Specific receipts: interest and dividends: whether trade receipt
The fact that the recipient of interest or dividends carries on a trade, profession or vocation does not of itself displace the general rule that the income should be brought to account for tax under its normal head of charge.
There are (limited) circumstances, as mentioned in BIM40801, in which interest and dividend income may be regarded as a trade receipt. See BIM40810 for the treatment for the purposes of loss relief of income which would be a trading receipt if it were not subject to tax under other provisions.
The interest or dividend will not qualify as a trade receipt unless it has satisfied at least one of the three tests described below.
General test - whether an integral part of the business
The general test is that interest and dividends normally rank as trade receipts only where it is an integral part of the business operations to employ capital to produce such income, for example, in the case of banks and other financial concerns. (See Nuclear Electric Plc v Bradley  68TC670 where the House of Lords approved the reasoning in an earlier Court of Session case, Bank Line Ltd v CIR  49TC307; and, by way of contrast, Liverpool and London and Globe Insurance Co v Bennett  6TC327.)

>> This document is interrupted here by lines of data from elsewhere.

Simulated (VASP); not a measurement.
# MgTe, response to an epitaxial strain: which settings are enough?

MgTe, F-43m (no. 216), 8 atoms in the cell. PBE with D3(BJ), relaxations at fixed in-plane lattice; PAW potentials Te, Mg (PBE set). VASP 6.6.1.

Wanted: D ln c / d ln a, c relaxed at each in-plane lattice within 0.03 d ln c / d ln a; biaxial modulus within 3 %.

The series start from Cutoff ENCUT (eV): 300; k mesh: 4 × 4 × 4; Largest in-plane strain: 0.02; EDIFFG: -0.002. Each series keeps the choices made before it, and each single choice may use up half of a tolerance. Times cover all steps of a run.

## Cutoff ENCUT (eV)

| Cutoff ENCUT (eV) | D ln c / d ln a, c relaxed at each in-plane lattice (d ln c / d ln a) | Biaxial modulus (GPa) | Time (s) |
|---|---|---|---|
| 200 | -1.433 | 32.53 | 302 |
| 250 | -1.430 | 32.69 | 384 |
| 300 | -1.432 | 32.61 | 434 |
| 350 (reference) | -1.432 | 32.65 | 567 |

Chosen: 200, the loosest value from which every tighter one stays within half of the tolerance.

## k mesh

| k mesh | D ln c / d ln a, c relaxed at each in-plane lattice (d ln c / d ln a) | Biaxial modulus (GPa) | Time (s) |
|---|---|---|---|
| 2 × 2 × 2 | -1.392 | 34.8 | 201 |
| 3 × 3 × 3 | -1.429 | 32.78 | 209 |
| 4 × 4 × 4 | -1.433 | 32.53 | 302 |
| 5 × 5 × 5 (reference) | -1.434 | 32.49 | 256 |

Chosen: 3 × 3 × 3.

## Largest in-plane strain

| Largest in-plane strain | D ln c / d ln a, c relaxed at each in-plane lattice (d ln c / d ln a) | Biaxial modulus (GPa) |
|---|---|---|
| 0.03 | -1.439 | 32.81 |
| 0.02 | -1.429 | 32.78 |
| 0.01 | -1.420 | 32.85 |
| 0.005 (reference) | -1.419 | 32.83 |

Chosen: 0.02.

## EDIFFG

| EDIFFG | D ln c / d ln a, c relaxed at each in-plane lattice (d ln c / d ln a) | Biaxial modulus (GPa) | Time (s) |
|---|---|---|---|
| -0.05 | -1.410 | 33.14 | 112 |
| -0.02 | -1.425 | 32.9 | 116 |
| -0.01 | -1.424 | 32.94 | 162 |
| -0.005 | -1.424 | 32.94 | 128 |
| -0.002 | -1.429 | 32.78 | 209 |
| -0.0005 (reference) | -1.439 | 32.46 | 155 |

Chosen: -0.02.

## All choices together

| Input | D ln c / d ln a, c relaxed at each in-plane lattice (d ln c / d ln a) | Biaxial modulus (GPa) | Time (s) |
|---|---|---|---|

HMRC practice regarding interest
In the particular case of interest on investments the HMRC view is that interest on an investment may be treated as trading income if:
- the investment is for a short term, and
- it is an integral feature of the trading activity to make such an investment, and
- the funds deposited can be regarded as continuing to be employed in the business and to form part of the current working capital.
Investments made in the course of banking, insurance and other financial trades will normally meet these conditions. See for example the Liverpool and London and Globe Insurance case.
Investments by non-financial concerns are unlikely to meet these conditions if for example they:
- endure from one period of account to another, or
- represent capital even if it is only temporarily surplus to requirements, or
- although short term, represent part of a series of deposits which together constitute a long term setting aside of part of the capital.
A non-financial concern may charge a price for its goods or services which reflects the fact that interest will be earned over a relatively brief period on the cash received from customers before the money has to be used to meet the related business expenditure.
In this situation the tests set out above are likely to be satisfied. Depending on the particular facts one example of such a business might be a package tour operator.
Trade interest and interest on current account balances
You should also accept that interest arising in the following circumstances has the character of a trade receipt:
- interest arising on balances outstanding in respect of goods or services supplied to customers (‘trade interest’);
- interest on business current account balances with a bank (so long as the balances do not exceed the ordinary banking requirements of the trade).
As regards bank interest etc received by a solicitor in the exercise of his profession, see BIM65800 onwards.